Furthermore, Missouri has a history of coziness with the Confederates. During the Civil War, the state was torn -- literally and figuratively -- between the sentiments of its large population of Southern settlers and its pro-Union settlers. Ed Sebesta, an independent watchdog of the "neo-Confederacy movement," notes, "During the Civil War, some Missouri white supremacists set up a government in exile in Texas."
Though he would surely characterize the exiles differently, Ashcroft does mention the Texas connection in his Southern Partisan interview. "I was down in Texas the other day, and someone asked, 'Where was Missouri during the Civil War?' I said, 'Frankly, it was in Texas.'"
Sebesta believes Ashcroft granted the Southern Partisan interview and made pro-Confederate statements at a time when he hoped to run for the presidency in 2000. (The interview was published in October 1998.)

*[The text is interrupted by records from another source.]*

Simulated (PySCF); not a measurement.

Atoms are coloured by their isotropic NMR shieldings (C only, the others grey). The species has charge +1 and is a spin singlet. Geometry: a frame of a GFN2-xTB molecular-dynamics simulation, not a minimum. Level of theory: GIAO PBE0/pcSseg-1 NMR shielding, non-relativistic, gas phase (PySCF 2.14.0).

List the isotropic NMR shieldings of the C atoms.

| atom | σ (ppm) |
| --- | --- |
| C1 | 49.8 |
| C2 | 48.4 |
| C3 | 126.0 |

Potok says that such a move was an unusual step for a veteran politician looking to raise his national profile. "Most of them would do this early in their careers, before they knew any better," he says. "This was just foolish." Given the heat of the confirmation process, Potok says he wouldn't be surprised if the Southern Partisan interview gives Ashcroft a major headache. "Look at what happened to John McCain," he says.
After the New Republic blew the whistle on Richard Quinn, McCain's embattled consultant, Quinn's Southern Partisan writings came under scrutiny, including an article he authored in 1983 criticizing the authorization of a holiday honoring Martin Luther King Jr. "King Day should have been rejected because its purpose is vitriolic and profane," Quinn wrote.
He continued: "Ignoring the real heroes in our nation's life, the blacks have chosen a man who represents not their emancipation, not their sacrifices and bravery in service to their country; rather, they have chosen a man whose role in history was to lead his people into a perpetual dependence on the welfare state, a terrible bondage of body and soul."
In a 1990 column, Quinn wrote that Klansman-turned-politico David Duke won a seat in the Louisiana Legislature because he spoke for ordinary Americans "fed up with drugs and street violence, with special interest politics and 'reverse discrimination,' with the bloating of the welfare state, the decay of the cities ... and the disintegration of the American family."
That same year, Quinn was notably less forgiving when it came to Nelson Mandela. "Mandela," he wrote, "was put in jail 27 years ago -- not because of his humanitarian philosophy -- but because he was a terrorist who openly advocated (and personally committed) violence." Quinn lamented that Mandela's critics were forced into silence by the forces of political correctness. "How many people ... are well aware that Mandela is a bad egg ... but are afraid to express their real opinions publicly?"
Now Quinn wonders why some of the Southern Partisan's critics won't give him the benefit of the doubt, or allow for the possibility that he might have changed his mind since those writings. "I'm not proud of everything I wrote 10 years ago, no," he says, adding that lots of conservatives writing at the time had shared his feelings about King, Duke and Mandela.
But stung by the criticism, and operating in a new conservative landscape intent on appealing to a much broader constituency, Quinn took elaborate steps to revise his previous writings in a letter responding to People for the American Way's charges last year. Now, he wrote, "Dr. King has come to symbolize the highest ideals of justice and dignity rather than the conflict that, 17 years ago, I thought might be part of the symbolism," adding, "I am pleased that the King Holiday is now honored all over the nation."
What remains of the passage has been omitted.